In the second half, we had a Nigel Osborne piece, not listed as a premiere but clearly fairly fresh (and the man himself came up to take a bow at the end so I'm guessing maybe the first big public airing). The piece was called Balkan Dances and Laments, scored for piano, violin, viola, cello and oboe, and arose from Osborne's interest in South Balkan music and especially in the relationship between its rhythmic structures and its harmonic ones. I'm not very familiar with Osborne's music, and while BD&L didn't take me out of my comfort zone as a listener it took me well beynd it in terms of my ability to analyse what I was hearing in any coherent way. There were inevitably some sections which sounded like Bartók, sufficently so in a couple of places that I suspect deliberate homage rather than mere coincidence of musical roots. One interesting feature was that the pianist, as well as playing normally, is required at both the beginning and the end to play some of the piano strings with what looked like a loop of nylon tape (a violin bow without the stick, as it were) to create low hums. Overall quite an effective piece, and I may give it aother shot when BBC radio 3 broadcasts the concert (on August 28th, I think).

Finally Jane Irwin came back on for the piece I was most interested in, Luciano Berio's Folk Songs. Berio is one of those composers best known for his sometimes pretty extreme modernism, but in these songs written for his then wife Cathy Berberian he shows a charming and approachable side. Some of the songs are straightforward (-ish) arrangements of traditional songs from Armenia, Sicily, Sardinia and the Auvergne (the latter taken from Canteloube's famous collection). The two American songs are actually compositions by the late great John Jacob Niles (folk-song collector, singer and dulcimerist extraordinaire). The Italian songs in the suite are pure Berio in their music (though I think traditional in lyrics). Finally, there is a glorious Azerbaijan Love Song which was found by Cathy Berberian on an old Soviet 78 rpm record. She transcribed the text (in an Azerbaijani dialect) phonetically; apart from one passage - sung in Russin for some reason - in which love is compared to a stove, the lyrics have to date defied translation.

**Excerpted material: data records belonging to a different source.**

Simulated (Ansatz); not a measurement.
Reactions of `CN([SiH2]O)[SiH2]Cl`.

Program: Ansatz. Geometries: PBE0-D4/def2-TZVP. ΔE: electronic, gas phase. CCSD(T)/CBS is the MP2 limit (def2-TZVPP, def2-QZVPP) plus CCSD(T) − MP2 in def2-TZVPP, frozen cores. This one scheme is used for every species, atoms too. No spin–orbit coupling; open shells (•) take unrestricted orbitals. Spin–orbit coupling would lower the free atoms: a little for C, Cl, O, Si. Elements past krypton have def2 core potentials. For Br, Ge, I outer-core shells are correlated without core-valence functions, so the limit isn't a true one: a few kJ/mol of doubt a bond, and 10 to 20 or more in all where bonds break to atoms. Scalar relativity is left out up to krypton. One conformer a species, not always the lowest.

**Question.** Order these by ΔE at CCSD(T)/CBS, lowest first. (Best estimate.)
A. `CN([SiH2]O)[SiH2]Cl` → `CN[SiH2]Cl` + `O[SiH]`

Jane Irwin did a magnificent job on the Berio songs. Berberian had a uniquely flexible voice and a prodigious talent, and any singer tackling a piece written for her is liable to find it a tall order. In the songs where a robust approach is called for (the programme notes describe Berberian "bawling with the subtlety of a fishmonger" in her recording of A la femminisca) the strain of simply not being Cathy perhaps showed a little, but Ms Irwin clearly wasn't going to be overcome by it. In the more delicately written songs her voice was very beautiful, and all the performances were perfectly judged (and beautifully supported by the ensemble, now comprising flute, clarinet, viola, cello, harp and two percussionists). (A propos the latter, one doesn't often see two sets of tubular bells being played at the same time!) For the final Azerbaijan Love Song everyone, but most especially Jane Irwin, simply let rip with the sheer joy of music-making. Tremendous. Listen for yourselves when the BBC broadcast it.

Friday, August 10, 2007

Not the Edinburgh Festival - Part Two

Victoria Week in Ballater usually features an appearance by one of the ensembles from the Aberdeen Youth Festival. This year it was the turn of Gary Straker's Steel Pan School Orchestra from Trinidad and Tobago. who are without doubt the best steel band I've ever seen. The first half of their concert was good, with a mix of Caribbean music, Mozart, Lennon and McCartney and some Scots tunes, ending with a version of Scotland The Brave that segued into a furious jam. All from memory, and all directed by Gary Straker by means of the odd wave of the hand and a lot of body language. But the second half was simply jaw-dropping. It seemed to be more of the same (and none the worse for that) until we got to Take Five (Paul Desmond's old hit for the Dave Brubeck Quartet). Gary Straker's arrangement was a little wayward in some ways, but allowed for some tremendous jazz soloing from almost every member of the band. Bear in mind that these are kids ranging in age from nine to twenty-one: they were improvising as well as jazzmen three times their age. And just when we thought they'd peaked, they did a stunning arrangement of the Hallelujah chorus (and not by any means a dumbed-down version). Truly extraordinary.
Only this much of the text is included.